Make Tellurium / Selenium work with Firefox and Snow Leopard

TDL’s been playing around with Tellerium / Selenium for functional web-based tests for a little while now. Unfortunately everyone who’s been messing around with it has been running them on Ubuntu and the others of us on the team have OS X. When you run the Tellerium tests on a Mac with Snow Leopard they fail to start Firefox with the following output from the Selenium server:

Preparing Firefox profile...
dyld: Library not loaded: /usr/lib/libsqlite3.dylib
Referenced from: /System/Library/Frameworks/Security.framework/Versions/A/
   Security
Reason: Incompatible library version: Security requires version 9.0.0 or 
   later, but libsqlite3.dylib provides version 1.0.0

What is Wrong?

The problem Firefox is complaining about is the version of libsqllite3.dylib found. Snow Leopard ships with a version of libsqllite in /usr/lib and Firefox also provides it’s own version of libsqllite3. Unfortunately there is a bug in Selenium 1.0.1 with how it calls Firefox that was patched in next version 1.0.2, however because of other bugs Tellerium is staying with 1.0.1 for now. You can read more about that decision in the mailing list thread:

http://www.mail-archive.com/tellurium-users@googlegroups.com/msg02149.html

The actual problem, at least from an outside view point, is dirt simple. When Selenium calls Firefox it sets up a set of environmental variables, one of which is:

DYLD_LIBRARY_PATH="null:/Applications/Firefox.app/Contents/MacOS"

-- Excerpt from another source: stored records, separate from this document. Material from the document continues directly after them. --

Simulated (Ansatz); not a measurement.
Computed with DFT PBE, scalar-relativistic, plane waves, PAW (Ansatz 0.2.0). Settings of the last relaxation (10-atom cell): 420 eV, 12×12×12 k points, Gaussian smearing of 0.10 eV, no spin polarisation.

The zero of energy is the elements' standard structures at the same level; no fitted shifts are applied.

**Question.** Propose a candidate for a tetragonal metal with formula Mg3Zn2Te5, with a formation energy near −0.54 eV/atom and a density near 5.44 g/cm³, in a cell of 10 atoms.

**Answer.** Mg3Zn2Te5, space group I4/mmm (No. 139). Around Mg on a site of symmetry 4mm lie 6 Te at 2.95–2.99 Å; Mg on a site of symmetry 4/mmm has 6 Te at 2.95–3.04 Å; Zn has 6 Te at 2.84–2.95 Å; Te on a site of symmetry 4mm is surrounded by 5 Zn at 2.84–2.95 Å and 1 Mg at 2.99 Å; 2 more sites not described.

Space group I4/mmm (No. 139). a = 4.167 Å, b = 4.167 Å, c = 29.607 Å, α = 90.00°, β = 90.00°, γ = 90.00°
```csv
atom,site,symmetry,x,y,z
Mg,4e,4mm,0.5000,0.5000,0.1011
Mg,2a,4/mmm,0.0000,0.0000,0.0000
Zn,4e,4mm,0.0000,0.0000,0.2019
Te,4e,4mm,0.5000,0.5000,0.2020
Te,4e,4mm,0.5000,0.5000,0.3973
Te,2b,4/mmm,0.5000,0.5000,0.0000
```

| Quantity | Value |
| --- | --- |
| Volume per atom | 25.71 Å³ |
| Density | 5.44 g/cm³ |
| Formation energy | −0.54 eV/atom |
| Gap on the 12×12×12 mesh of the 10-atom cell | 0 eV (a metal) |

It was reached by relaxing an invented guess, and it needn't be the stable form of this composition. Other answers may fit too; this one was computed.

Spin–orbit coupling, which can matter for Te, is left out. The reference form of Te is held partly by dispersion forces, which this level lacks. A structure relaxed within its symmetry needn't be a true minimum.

As you can probably see there’s a problem with the path with the “null” that snuck in there. So somewhere in Selenium there’s some place where they forgot to check for a null value. When Firefox starts up it’s not able to find it’s local copy of libsqllight because of the invalid path arguments. But Firefox will happily guess a good set of paths if you forget to set the DYLD_LIBRARY_PATH, so a simple solution is to place a simple bash script in-between Selenium and Firefox that simple removes the corrupted path.

A Simple Solution

  1. Create simple Selenium 2 firefox shell script which removes the corrupted path variable. Here’s mine:

    #!/bin/bash
    
    unset DYLD_LIBRARY_PATH;
    /Applications/Firefox.app/Contents/MacOS/firefox-bin $@
    
  2. Change Selenium to call your bash script directly instead of Firefox. Inside the connector configuration for your project you’ll have a line configuring your scripts to use Firefox, after the designation “*firefox” you can provide a path to where to find the browser. Change that path to the shell script that you created in step 1.

    connectior {
         /** snip... **/
         browser = "*firefox /full/path/to/your/selenium2firefox.sh"
    

Conclusion

Beyond the basic hackish-nature of the working around the big downside is to using the approach is that Tellerium is not closing the old Firefox instances once it’s finished with them. That is at least a big improvement over the previous state of not able to run, so you can at least hobble along for a little while.